Lohan plays Lola, a die-hard Manhattanite horrified at the prospect of moving to the New Jersey hinterlands with her mom (Glenne Headly) and twin sisters. Coming off a breakout performance in “Freaky Friday,” Lohan hurls herself into the role of Lola, but her spirited delivery is not enough to lift the movie out of banality.

Viewing herself as a “flamingo in a flock of pigeons,” Lola sets out to elevate the cultural sensibilities of her new classmates in Jersey.

She finds friends and allies in timid Ella (Alison Pill, showing her softer, mousier side after a terrific role as Katie Holmes’ shrewish sister in last year’s “Pieces of April”) and Sam (Eli Marienthal, stuck in a superficial part).

But class princess Carla (Megan Fox) and her gang of harpies set out to undermine Lola, who beats out Carla for the coveted lead in the school’s “Pygmalion” musical.

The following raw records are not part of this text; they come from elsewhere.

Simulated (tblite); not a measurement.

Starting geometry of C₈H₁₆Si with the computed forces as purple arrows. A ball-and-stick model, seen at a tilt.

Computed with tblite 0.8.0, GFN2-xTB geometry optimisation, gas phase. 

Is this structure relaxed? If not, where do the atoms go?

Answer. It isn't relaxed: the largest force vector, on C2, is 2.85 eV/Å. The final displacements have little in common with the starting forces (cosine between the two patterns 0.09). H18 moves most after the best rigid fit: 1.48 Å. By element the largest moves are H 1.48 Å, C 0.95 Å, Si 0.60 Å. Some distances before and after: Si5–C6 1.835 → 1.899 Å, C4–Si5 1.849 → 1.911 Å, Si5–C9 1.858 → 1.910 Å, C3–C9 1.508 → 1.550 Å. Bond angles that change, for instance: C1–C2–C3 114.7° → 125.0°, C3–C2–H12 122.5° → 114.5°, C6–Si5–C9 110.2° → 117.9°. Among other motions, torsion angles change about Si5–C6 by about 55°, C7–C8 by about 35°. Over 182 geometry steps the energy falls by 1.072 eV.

Much of the movie centers on Lola and Carla’s rivalry over the farewell concert of rock band Sidarthur and access to a post-show party at the New York loft of brooding lead singer Stu Wolff (Adam Garcia), whom Lola worships as the best poet since Shakespeare.

The movie wastes Headly in a drab mom’s role, while Carol Kane grates shrilly as Lola’s uptight drama teacher.

“Drama Queen” may well capture the single-minded intent of teens over inconsequential matters, but it’s a tiresome picture, watching Lola whine and prattle endlessly.